Filed Pursuant to Rule 424(b)(3)
Registration No. 333-281160
PROSPECTUS SUPPLEMENT NO. 5
(to Prospectus dated May 5, 2025)
STARDUST POWER INC.
Up to 55,190,875 Shares of Common Stock
Up to 10,566,596 Shares of Common Stock Underlying Warrants
Up to 5,566,667 Warrants to Purchase Common Stock
This prospectus supplement supplements the prospectus dated May 5, 2025 (the “Prospectus”), which forms a part of our registration statement on Form S-1 (No. 333-281160). This prospectus supplement is being filed to update and supplement the information in the Prospectus with the information contained in our Form 8-K filed with the Securities and Exchange Commission (the “SEC”) on September 4, 2025 (the “Form 8-K”). Accordingly, we have attached the Form 8-K to this prospectus supplement.

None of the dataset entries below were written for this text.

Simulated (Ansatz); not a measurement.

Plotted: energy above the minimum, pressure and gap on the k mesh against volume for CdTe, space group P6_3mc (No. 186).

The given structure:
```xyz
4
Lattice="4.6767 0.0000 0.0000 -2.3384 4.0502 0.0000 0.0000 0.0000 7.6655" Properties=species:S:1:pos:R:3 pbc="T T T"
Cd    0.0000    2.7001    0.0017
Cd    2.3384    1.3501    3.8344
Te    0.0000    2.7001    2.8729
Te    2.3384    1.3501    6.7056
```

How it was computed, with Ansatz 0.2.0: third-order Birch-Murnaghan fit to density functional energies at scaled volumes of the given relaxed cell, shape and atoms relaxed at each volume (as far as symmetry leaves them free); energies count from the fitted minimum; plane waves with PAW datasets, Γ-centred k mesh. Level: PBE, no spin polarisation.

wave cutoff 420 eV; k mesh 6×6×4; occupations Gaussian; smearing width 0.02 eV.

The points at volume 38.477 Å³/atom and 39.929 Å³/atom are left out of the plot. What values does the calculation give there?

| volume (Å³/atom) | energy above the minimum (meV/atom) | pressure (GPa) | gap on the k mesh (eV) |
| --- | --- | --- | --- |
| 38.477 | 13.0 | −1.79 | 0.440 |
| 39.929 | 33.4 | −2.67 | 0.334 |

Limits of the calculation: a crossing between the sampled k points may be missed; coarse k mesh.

The Prospectus and this prospectus supplement relate to the offer and resale from time to time by the selling securityholders named in this Registration Statement or their permitted transferees (the “Selling Securityholders”) of the following:
(i) up to 55,190,875 shares of common stock, par value $0.0001 per share (the “Common Stock”), consisting of:
(a) | up to 127,777 shares of Common Stock issued to former GPAC II Public Shareholders (as defined in the Prospectus) at Closing (as defined in the Prospectus) pursuant to certain Non-Redemption Agreements (as defined in the Prospectus); |
(b) | up to 4,000,000 shares of Common Stock (including 1,000,000 shares that are subject to forfeiture) issued to the Sponsor at Closing in exchange for an equivalent number of Class B ordinary shares, par value $0.0001 per share, of GPAC II that were originally purchased for approximately $0.003 per share; |
(c) | up to 1,077,541 shares of Common Stock issued to PIPE Investors (as defined in the Prospectus) at Closing pursuant to certain PIPE Subscription Agreements (as defined in the Prospectus) at a purchase price of $9.35 per share; |
(d) | up to 2,024,985 shares of Common Stock held by holders of vested RSU awards; |
(e) | up to 42,393,905 shares of Common Stock issued to certain third parties and affiliates of Stardust Power at Closing (which in each case were issued as consideration in the Business Combination (as defined in the Prospectus) based on a value of $10.00 per share); and |
(f) | up to 5,566,667 shares of Common Stock issuable upon exercise of the Private Warrants (as defined in the Prospectus); and |
(ii) up to 5,566,667 Private Warrants, which were originally purchased at a price of $1.50 per Private Warrant.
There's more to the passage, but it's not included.